Mon, Sep 25, 2006 - Page 20 News List

Casey makes Cup history with winning hole-in-one

AWESOME ACE Paul Casey added the first match-winning hole-in-one in Ryder Cup history to his ?1 million victory in Wentworth last Tuesday


Europe's Paul Casey, center, is embraced by his partner Jocelyn Hefner as they watch a replay of his hole-in-one on the 14th tee after the foursomes match against Stewart Cink and Zach Johnson of the US, on the second day of the 2006 Ryder Cup at the K Club golf course in Straffan, Ireland, on Saturday.


Paul Casey found something even better than winning the richest prize in golf: an ace to win his match at the Ryder Cup.

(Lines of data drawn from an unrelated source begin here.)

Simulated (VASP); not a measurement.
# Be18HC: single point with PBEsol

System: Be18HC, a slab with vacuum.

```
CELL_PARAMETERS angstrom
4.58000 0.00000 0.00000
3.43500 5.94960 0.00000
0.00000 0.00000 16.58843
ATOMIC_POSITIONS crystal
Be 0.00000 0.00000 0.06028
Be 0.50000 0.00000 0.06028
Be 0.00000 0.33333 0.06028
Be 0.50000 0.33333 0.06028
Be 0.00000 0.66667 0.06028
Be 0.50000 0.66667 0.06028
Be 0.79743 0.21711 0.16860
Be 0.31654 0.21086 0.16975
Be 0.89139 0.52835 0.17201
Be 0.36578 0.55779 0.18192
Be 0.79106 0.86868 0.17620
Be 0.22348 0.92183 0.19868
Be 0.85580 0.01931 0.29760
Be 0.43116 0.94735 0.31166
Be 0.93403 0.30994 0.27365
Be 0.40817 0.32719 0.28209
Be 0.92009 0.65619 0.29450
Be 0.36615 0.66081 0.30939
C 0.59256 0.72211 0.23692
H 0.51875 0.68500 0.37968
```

A week after collecting ?1 million (US$1.88 million) as World Match Play champion at Wentworth, Casey crossed the Irish Sea to ace the par 3, 213-yard 14th at the K Club and make Ryder Cup history.

It was the first time in 79 years of Ryder Cup play that a match had finished with an ace, giving himself and David Howell a 5 and 4 win over Stewart Cink and Zach Johnson to help Europe to a healthy 10-6 advantage going into yesterday's singles matches.

"I knew it was close. But, when the crowd reacted, it was a bizarre moment, hands in the air," Casey said after seeing his 4-iron tee shot roll gently into the hole. "I looked at Stewart and Zach and that was it. A surreal moment, not walking up to a green."

"The reaction of the whole crowd was great and to see it on the big-screen TV was fantastic. It's probably something that will go down in history. I've seen holes-in-one at the Ryder Cup -- Nick Faldo, Howard Clark, Costantino Rocca, there's a few Europeans who have made holes-in-one. But, to close out a match is something different," he said.

If Casey had followed the advice of Europe's captain, Ian Woosnam, he may well not have done it.

"Woosie said to me that all of the other guys had hit 3-irons," he said. "As it turned out, it was a perfect 4-iron."

The foursomes victory meant Casey was unbeaten in three matches at the 36th Ryder Cup after halving both his foursomes in partnership with Sweden's Robert Karlsson, each time against Cink and J.J. Henry.

In Saturday's match against Cink and Johnson, the Europeans won four holes in a row from the second and went 5-up at the 13th. When Casey aced 14, the match was all over without Cink even teeing off.

By a strange twist, the Europeans then conceded to Cink which meant he also had a "1" on his card without even hitting the ball.

It was feared that, during his celebrations, Casey lost his club to one of the spectators who were wildly cheering behind the barriers alongside the tee.

"I know where the ball is," he said. "The ball is very safe. There is a 4-iron in my bag in the locker room. I haven't checked to see if it's mine yet. It was not a primary concern where the 4-iron was going."